NOME, Alaska (BP)–NASCAR has its Daytona 500. Colleges have the Final Four and the BCS. Baseball has its World Series; the NFL, its Super Bowl. For Alaskans, meanwhile, it’s the Iditarod, or the “Last Great Race” as it’s also called.
The grueling 1,049-mile trek starts in Anchorage on the first Saturday in March and then heads west across Alaska to Nome for 10 or more days. This year’s race began March 7, with the winner, Lance Mackey, crossing the finish line March 18. The last racer crossed the finish line March 24.
Between Anchorage and Nome, 65 Iditarod racers and their teams of up to 16 Alaskan Huskies confront jagged mountain ranges, frozen rivers, dense forests, miles of windswept coast and sea ice — in temperatures far below zero. Factoring for the wind chill, this year’s low was 140 degrees below zero one night. The wind often causes a total lack of visibility between the race’s 25 rest stops or “checkpoints” 200 miles apart.
“The people who race in the Iditarod are tough, rough and sometimes wild people,” said Brenda Crim, a North American Mission Board missionary and director of Baptist Campus Ministry at the University of Alaska-Anchorage.
To Crim, the Iditarod is not just an Alaskan tradition dating back to 1973. The recently completed Iditarod was the fifth year that Crim, her Anchorage staff and 110 volunteers from across the United States have organized extensive ministry in conjunction with the race — an effort that stirred some 132 Alaskans to make decisions for Christ.
At the ceremonial starting line in Anchorage, Crim and her team handed out 2,000 cups of free coffee and cocoa to spectators. Other ministries in Nome focused on senior adults and youth. One night, Crim and her team sponsored a chili supper and showed the movie “Fireproof” for free.
With temperatures in Anchorage and Nome always hovering at zero or below, Crim said tubes of Chapstick — donated by Southern Baptists across the nation — were popular giveaways, with more than 2,000 tubes given away just at the starting line. Crim said her living room is still piled high with Chapstick that she’ll use in ministry in the future.
Since basketball is the favorite sport of Alaska’s kids, several Iditarod ministry projects featured the round ball, including a “Crossfire Basketball Ministry” evangelistic exhibition which led to 60-plus decisions for Christ at a Nome-area high school. Another initiative: handling concessions at a Nome basketball tournament, with Crim returning the money to the community for a women’s shelter and youth ministry.

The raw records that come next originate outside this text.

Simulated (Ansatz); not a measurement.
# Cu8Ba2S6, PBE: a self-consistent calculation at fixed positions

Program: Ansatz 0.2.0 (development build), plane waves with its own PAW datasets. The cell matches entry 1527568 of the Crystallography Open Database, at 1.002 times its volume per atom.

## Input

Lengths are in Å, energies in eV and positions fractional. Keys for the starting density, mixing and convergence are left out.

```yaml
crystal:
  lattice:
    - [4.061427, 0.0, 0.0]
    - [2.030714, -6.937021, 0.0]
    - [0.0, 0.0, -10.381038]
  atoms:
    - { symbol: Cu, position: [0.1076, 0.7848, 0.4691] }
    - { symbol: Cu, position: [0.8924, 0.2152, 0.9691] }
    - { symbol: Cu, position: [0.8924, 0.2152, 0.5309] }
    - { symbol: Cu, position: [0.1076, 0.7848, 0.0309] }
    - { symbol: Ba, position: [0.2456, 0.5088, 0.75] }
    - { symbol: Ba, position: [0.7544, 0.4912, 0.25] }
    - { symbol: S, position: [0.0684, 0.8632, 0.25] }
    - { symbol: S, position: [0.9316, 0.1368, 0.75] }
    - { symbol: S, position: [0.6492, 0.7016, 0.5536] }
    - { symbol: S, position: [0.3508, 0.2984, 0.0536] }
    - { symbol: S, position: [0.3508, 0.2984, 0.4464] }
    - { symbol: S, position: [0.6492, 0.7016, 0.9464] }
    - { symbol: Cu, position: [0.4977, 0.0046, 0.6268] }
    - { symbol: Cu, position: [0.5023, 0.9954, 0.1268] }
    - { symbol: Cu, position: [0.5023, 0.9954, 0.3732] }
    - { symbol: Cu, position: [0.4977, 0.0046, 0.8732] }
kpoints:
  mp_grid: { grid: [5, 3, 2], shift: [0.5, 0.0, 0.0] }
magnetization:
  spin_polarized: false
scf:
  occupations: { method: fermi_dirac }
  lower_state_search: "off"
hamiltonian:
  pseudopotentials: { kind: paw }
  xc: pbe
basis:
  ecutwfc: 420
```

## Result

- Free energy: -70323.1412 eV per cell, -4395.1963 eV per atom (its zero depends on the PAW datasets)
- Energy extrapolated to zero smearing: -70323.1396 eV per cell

Outside Anchorage, Nome and a few other cities, Alaska is largely a rural village-based culture, Crim noted.
“If we can turn around the villages, we’ll turn around Alaska,” she said. “People are hungry and responsive to the Gospel, whether they’re senior adults, adults, kids or students.
“Once they accept Christ, they have to be discipled,” she added, “but the challenge is that in Alaska they are so scattered. There are not enough Southern Baptist churches to send them to. In fact, in 130 villages, there are no churches of any kind.”
Crim said there’s no way she and her two Anchorage co-workers, Charlie Parnell and Spring Pungowiyi, can run all of their ministry projects during the course of a year, which includes a salmon-fishing outreach when the Alaskan salmon “run” each May. Spring is a NAMB US/C2 missionary, while Parnell is supported by his home church, Mobberly Baptist Church in Longview, Texas.
“Our volunteers and partners are so important to what we do,” Crim said, “and it’s so important that they come back year after year to work.”
This year’s Iditarod crew of 110 volunteers included students from Tarleton State University in Texas; the University of South Carolina; California Baptist University; Yorktown Baptist Church in Corpus Christi, Texas; and Christ Community Church in Huntersville, N.C., which has committed to up to five years of support for Crim’s Iditarod ministries.
Crim’s biggest challenge preparing for the Iditarod each March is finding enough economical lodging and food for her volunteers, the logistics for which she has down to a science. “This year, we had to ship in 3,700 pounds of food just for my volunteers,” she said. Nome Community Baptist Church, the SBC host church for the Iditarod ministry, houses up to 75 of the volunteers. Volunteers for the Iditarod ministries in 2010 will each pay a fee of $450 for lodging and meals.
“The Iditarod is not a tourist trip,” Crim joked. “It’s two weeks of 12-hour days. It’s not an Alaskan cruise trip. Volunteers should be ready to strap themselves in because they’re going for a ride!”
Brenda Crim is one of more than 5,600 North American Mission Board missionaries supported by the Annie Armstrong Easter Offering for North American Missions and the Cooperative Program. To view a video of her ministry, visit www.omxtv.com and click on the “Main Event” episode.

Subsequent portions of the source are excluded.